THE MAN WHO PLAYED WITH FIRE

Stieg Larsson's Lost Files and the Hunt for an Assassin

by Jan Stocklassa ; translated by Tara F. Chace

Pub Date: Oct. 1st, 2019
ISBN: 978-1-5420-9293-7
Publisher: Amazon Crossing

A dense examination of a notorious political assassination, as initially sleuthed by popular crime novelist Stieg Larsson.

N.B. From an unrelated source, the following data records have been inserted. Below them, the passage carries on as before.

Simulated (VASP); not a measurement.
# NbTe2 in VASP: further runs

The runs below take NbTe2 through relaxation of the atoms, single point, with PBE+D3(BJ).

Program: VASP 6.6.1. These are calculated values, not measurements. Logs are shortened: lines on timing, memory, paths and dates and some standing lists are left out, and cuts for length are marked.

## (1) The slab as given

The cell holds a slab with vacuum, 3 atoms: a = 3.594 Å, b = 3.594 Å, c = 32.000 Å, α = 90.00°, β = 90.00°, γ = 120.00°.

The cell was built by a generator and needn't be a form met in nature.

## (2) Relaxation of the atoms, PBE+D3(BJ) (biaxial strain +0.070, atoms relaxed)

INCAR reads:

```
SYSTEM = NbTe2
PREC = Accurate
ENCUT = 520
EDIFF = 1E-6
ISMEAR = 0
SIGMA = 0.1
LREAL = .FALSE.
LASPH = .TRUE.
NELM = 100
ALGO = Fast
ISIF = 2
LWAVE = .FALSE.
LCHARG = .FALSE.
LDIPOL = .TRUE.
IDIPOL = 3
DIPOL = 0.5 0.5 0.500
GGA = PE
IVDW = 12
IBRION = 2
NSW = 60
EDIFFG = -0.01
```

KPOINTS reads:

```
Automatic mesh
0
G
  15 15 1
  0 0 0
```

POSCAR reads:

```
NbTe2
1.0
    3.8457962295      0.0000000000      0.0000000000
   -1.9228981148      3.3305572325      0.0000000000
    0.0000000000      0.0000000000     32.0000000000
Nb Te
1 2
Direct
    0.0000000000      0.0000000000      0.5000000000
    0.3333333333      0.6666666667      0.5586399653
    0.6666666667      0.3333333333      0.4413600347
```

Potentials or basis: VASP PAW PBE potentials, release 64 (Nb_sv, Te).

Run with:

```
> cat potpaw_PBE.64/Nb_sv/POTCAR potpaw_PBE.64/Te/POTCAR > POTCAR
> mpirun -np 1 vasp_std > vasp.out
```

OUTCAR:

Swedish journalist Stocklassa’s meandering book has a convoluted backstory, beginning with the author’s access to the files of the Millennium trilogy author, who died in 2004. Prior to his literary career, Larsson was a prolific investigative journalist whose focus on the European extreme right led him to consider the unsolved 1986 assassination of Swedish Prime Minister Olof Palme. “After five years of research,” writes Stocklassa, “I found Stieg Larsson’s forgotten archives and stepped into a world of people and events that felt like they came right out of one of Stieg’s books.” Larsson’s correspondence and reportage, excerpted here, showed his distrust of official narratives, and he concluded that the chaotic initial investigation of Palme’s murder focused on either a lone, disturbed perpetrator or a Turkish insurgent group. This explanation elided the more likely scenario of a connection to Sweden’s far-right underground, in concert with South African security forces, who were irritated by Palme’s stance against the apartheid regime. Stocklassa initially imagines Larsson’s perspective on the increasingly opaque murder even as his literary career approached success right before his death: “A dream for many, but Stieg still wanted other things as well.” Stocklassa eagerly reanimated Larsson’s investigation, a pursuit that became “my obsession.” His efforts are credible and commendable, and he was able to speak to shady figures in South Africa and elsewhere, but the narrative wanders away from the initial sourcing in Larsson’s abandoned files. Stocklassa concludes with “a possible picture” of how the assassination occurred, “if, that is, Stieg’s theory was right.” However, he cannot fill in all the blanks, ruefully concluding, “like Stieg before me, I continue to tug on the strings that stick out from the ball of yarn that is the Palme assassination.” In making up for speculation, Stocklassa relies on an overly detailed, verbose, often digressive style.

A mostly engrossing but florid historical conspiracy, of most interest to Larsson fans.